The Kilborn Alley Blues Band’s Put it in the Alley

I want to start this review off by saying that I don’t get out much, and I still have managed to see a handful of kick-ass local bands and a few crappy ones. And yet I have never seen The Kilborn Alley Blues Band, despite the 600-odd live shows the quintet has played. After hearing Put It In The Alley, their latest effort, perhaps I should. It’s music to get drunk to, or at least to go out and dance to. I listened to most of the CD while riding the bus across town, and the MTD doesn’t offer much room for gettin’ down.
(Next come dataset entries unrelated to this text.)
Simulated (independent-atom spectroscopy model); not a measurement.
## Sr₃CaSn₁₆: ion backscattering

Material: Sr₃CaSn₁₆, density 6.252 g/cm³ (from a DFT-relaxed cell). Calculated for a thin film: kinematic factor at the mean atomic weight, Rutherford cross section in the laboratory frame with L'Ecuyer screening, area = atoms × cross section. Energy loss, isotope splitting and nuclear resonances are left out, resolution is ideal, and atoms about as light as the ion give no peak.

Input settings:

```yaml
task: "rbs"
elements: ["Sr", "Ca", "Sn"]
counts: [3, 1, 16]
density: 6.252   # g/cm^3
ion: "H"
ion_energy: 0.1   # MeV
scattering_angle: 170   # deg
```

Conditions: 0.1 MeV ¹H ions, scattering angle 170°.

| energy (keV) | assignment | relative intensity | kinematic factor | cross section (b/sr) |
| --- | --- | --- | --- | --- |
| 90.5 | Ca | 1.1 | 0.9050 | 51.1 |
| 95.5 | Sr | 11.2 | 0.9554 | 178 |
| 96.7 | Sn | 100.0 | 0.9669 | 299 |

The album opens with “Your Next Baby’s Daddy,” a white trash bar song. Telling a woman she looks fine as she pushes a stroller down the road is pretty classy. The lyrics reminded me of one night at the Cowboy Monkey when an inebriated young man, after learning that I have kids, told me he’d “add more fuel to that fire,” which resulted in myself and my two female companions falling over from laughter rather than swooning. That guy would like “Your Next Baby’s Daddy,” and perhaps he could pick up some pointers.

The album’s third track, “The Blues Take Me In” boasts Joe Asselin’s heady harmonica and classic blues lyrics sung with perfection by Andrew Duncanson. “The blues takes me in/ When my woman puts me out/ The blues is my good friend/ Knows what I’m all about.”

“Tales From the Alley,” a song that is more subdued vocally and melodically, letting guitar and harmonica take center stage, as does “Campbell’s Blues”, another mellow tune with a crying guitar.

Put It In The Alley boasts a diverse array of the blues, from jammin’ (“Blues Boy From Illinois”) to melancholy (“Thousand Miles”), but does not go overboard with either. My only complaint is that the CD ends on a mellower note than I would have liked, with “I Like To Live The Love.” (But the lyrics are sort of a tongue twister!)

The Kilborn Alley Blues Band will be at the Rusty Spur in Decatur on July 28 at 9 p.m.